I have read The Girl With The Dragon Tattoo Graphic Novel, Book One, twice. It became clearer on the second reading but I still need to check some points with Ketlan who has read the novel and seen the films. Obviously, each adaptation should tell the story clearly enough on its own terms.
Seeing the film of a book sometimes makes us want to read the book. In this case, I am not in a hurry to read the original. I imagine that the disgraced journalist and the title character are view point characters for different chapters or sections of chapters? It would be interesting to read the memories, thoughts and feelings of the heroine since these are almost completely unstated in the graphic adaptation.
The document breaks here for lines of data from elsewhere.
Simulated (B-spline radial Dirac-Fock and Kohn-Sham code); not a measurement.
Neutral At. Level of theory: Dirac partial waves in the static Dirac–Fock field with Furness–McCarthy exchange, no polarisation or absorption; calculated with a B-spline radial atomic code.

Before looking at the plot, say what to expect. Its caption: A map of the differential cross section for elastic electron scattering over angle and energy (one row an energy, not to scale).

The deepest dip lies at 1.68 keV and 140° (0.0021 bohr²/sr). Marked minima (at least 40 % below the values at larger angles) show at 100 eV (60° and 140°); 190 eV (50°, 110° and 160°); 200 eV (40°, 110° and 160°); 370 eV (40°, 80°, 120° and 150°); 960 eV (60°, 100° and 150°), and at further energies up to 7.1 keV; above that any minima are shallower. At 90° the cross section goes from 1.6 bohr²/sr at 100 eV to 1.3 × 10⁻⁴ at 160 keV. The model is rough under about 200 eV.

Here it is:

When a comic is based on a screen drama, whether cinema or TV, the characters are drawn to resemble the actors but, when a film and a graphic novel are independently based on a prose novel, there need not be any resemblance. This happened with Neil Gaiman's Neverwhere. The comic was based either on the novel or on the TV script but not on the visuals of the TV series. The Black Friars were described as black men in the novel and were black on TV so should have been black in the comic. (The idea seemed to be a child's imagining of "Black Friars," as with some of the images in Alice. The child's viewpoint is a major feature in Gaiman's works.)
There are two films of The Girl With The Dragon Tattoo but the comic is, like them, independently based on the novel so need not resemble either film.